During a high-profile press conference today, Apple (NASDAQ:AAPL) CEO Steve Jobs defended the performance of the company's iPhone 4, citing a range of statistics on the gadget's return rates and dropped call figures, but said Apple would offer the more than 3 million customers who purchased an iPhone 4 a free case that Jobs said would improve the phone's reception.
According to media coverage of the event, Jobs spent much of the press conference defending the design and performance of the iPhone 4. Perhaps most interesting was his contention--and evidence--that other phones suffer from the same reception problems that have been so well-documented in Apple's latest iPhone. Specifically, Jobs offered videos showing similar antenna issues affecting Research In Motion's Bold 9700, HTC's Droid Eris and Samsung's Omnia II.

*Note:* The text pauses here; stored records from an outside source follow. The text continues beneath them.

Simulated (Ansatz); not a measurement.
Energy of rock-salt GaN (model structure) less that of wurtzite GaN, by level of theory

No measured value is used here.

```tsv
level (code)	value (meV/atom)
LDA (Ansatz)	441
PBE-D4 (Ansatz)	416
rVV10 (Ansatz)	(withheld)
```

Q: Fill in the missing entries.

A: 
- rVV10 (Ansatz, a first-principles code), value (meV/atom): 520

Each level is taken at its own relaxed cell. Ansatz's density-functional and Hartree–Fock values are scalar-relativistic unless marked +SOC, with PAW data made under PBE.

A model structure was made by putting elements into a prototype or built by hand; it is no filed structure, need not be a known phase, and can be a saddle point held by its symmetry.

Earlier this week, Consumer Reports engineers said they found that when a users' hand or finger touches the lower left side of the iPhone 4, it can cause the phone to lose its connection, particularly if it's already in a weak signal area. (During the press conference, Jobs said he was "stunned and upset by the Consumer Reports stuff that came out this week," according to a Wall Street Journal live blog of the event.)
Representatives from HTC, Samsung and RIM did not immediately respond to requests for comments.
Jobs said all smartphones suffer from similar antenna issues. He said the problem is due to physics, and argued that the iPhone 4 antenna issue--dubbed "antennagate"--has been blown out of proportion by an overzealous tech media. For evidence, Jobs said 0.55 percent of iPhone 4 users have called Apple's customer care department about the phone's antenna or reception. Further, he said the iPhone 4's return rate is 1.7 percent--far lower than the iPhone 3GS' 6 percent return rate.
Finally, Jobs discussed perhaps the most important statistic related to the device: dropped calls. He said he couldn't provide specific dropped call rates, but said the iPhone 4 drops less than one additional call per 100 than the 3GS--a figure Jobs said he suspects is due to the larger percentage of iPhone 3GS devices being shrouded in a case. He said 80 percent of iPhone 3GS owners left stores with a case, while only 20 percent of iPhone 4 owners encased their device on leaving a store.
"We think this has been so blown out of proportion," Jobs said, according to a live blog from Engadget. "So here's what we're going to do to make our users happy. The first part is the software update, that fixes the way the bars report and other bugs, that's out now. Second, people said the bumper fixes everything ... ‘Why don't you give everybody a case?' Okay--we'll give you a free case."
"Though free bumpers come at a cost, we see it as relatively immaterial (~$0.03 impact next quarter) and helps to put a little shine back on Apple's customer-centric focus," wrote UBS analyst Maynard Um in a research note issued immediately after the Apple press conference.
During a question-and-answer session following Jobs' presentation, Jobs described a Bloomberg article that reported he knew of the antenna issue before the release of the iPhone 4 as a "crock."
"We have a community at Apple of great engineers and scientists that debate everything," Jobs said, according to the WSJ. "The best ideas win, not the person highest on the org chart. What was portrayed in that article never came across my consciousness."
Another question centered on whether Jobs should apologize to investors and customers. To the customers who are having problems, "I apologize to them," Jobs said.
Earlier this month, Apple admitted that a flawed formula it uses to calculate the number of bars available for cellular service may be causing some iPhone 4 customers to experience reception problems. Apple yesterday released a software fix for the issue.
The dust-up comes weeks after Apple and AT&T (NYSE:T) were both sued in federal court by iPhone 4 customers who claim the companies knowingly sold them a defective product. The separate suits, filed in U.S. District Court in Maryland and in San Francisco, claim the two companies violated their warranty policies. The Maryland suit alleges the companies committed a host of other offenses, including general negligence, fraud, deceptive trade practices and misrepresentation.